Ottawa has made its funding support for the Town of Inuvik’s Midnight Sun Complex Pool official as part of a funding announcement blitz May 6.
Infrastructure and Community Minister Catherine McKenna announced the funding in conjunction with NWT MLA Michael McLeod, GNWT Housing Minister Paulie Chinna and Ka’a’gee Tu First Nation Chief Lloyd Chicot. In total, seven projects are getting a funding boost.
“I am very pleased that with this announcement we are able to demonstrate the continued collaboration between the Federal Government, the Government of the Northwest Territories, our Indigenous Governments and NWT community governments as they work towards enhancing and building sustainable community infrastructure,” said Chinna. “These projects in Kakisa, Inuvik, Fort Simpson, Fort Smith and Hay River will contribute to thriving, resilient northern communities.”
Work on the pool rehabilitation includes repairing or replacing the liner, water supply inlets, the main drains, the pool walls and tiling and the mechanical systems, as well as work on improving deck safety.

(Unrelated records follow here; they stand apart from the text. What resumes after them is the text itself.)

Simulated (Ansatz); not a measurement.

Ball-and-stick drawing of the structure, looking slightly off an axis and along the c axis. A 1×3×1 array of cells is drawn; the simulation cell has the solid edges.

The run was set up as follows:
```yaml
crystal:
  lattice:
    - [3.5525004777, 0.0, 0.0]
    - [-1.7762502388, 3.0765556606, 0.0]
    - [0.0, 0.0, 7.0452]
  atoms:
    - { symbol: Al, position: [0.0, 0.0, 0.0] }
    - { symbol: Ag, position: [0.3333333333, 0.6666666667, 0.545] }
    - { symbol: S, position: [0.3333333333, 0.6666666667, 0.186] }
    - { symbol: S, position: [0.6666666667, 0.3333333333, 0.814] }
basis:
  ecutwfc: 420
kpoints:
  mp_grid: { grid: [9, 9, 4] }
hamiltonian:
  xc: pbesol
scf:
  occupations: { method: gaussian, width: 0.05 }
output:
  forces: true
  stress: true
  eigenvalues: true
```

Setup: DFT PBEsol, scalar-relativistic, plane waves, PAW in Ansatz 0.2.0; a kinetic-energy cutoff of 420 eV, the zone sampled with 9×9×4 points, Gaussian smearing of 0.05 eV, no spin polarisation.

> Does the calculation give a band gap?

Aside from the $562,500 for the pool, a second project in Inuvik is also getting funding. The Inuvialuit Communications Society is receiving $185,625 for upgrades to the Tusaayaksat building. The work will consist of increasing accessibility options for the building, constructing an outdoor programming space, improving connectivity to the building to support video conferencing and renovating the indoor programming space.
Also included in the funding announcement is $225,000 for the Town of Hay River’s water treatment plant project. Funding will go towards a feasibility study to determine how construction of a replacement water treatment system should be implemented. The Village of Fort Simpson is getting over $500,000 for two related projects — $288,750 for rehabilitation of its outdoor pool and $262,500 for the installation of a new community splash park, playground and gathering area.
A walking trail and basketball court in the Town of Fort Smith is getting $309,791 for resurfacing, which consists of replacing the asphalt for an area over 6000 square metres.
Lastly, the community of Kakisa in the Ka’a’gee Tu First Nation is receiving $225,000 for the construction of a cultural arbour centre. The centre will serve numerous communities needs, including meetings, feasts and ceremonies.
“Cultural and recreational centres are at the heart of our communities,” said McKenna. “Federal funding will support seven projects in communities across the Northwest Territories, including construction of a new arbour in the Ka’a’gee Tu First Nation community of Kakisa, a family-focused space to gather for cultural ceremonies and celebrations.
“Canada’s infrastructure plan invests in thousands of projects, creates jobs across the country, tackles climate change and builds more inclusive communities.”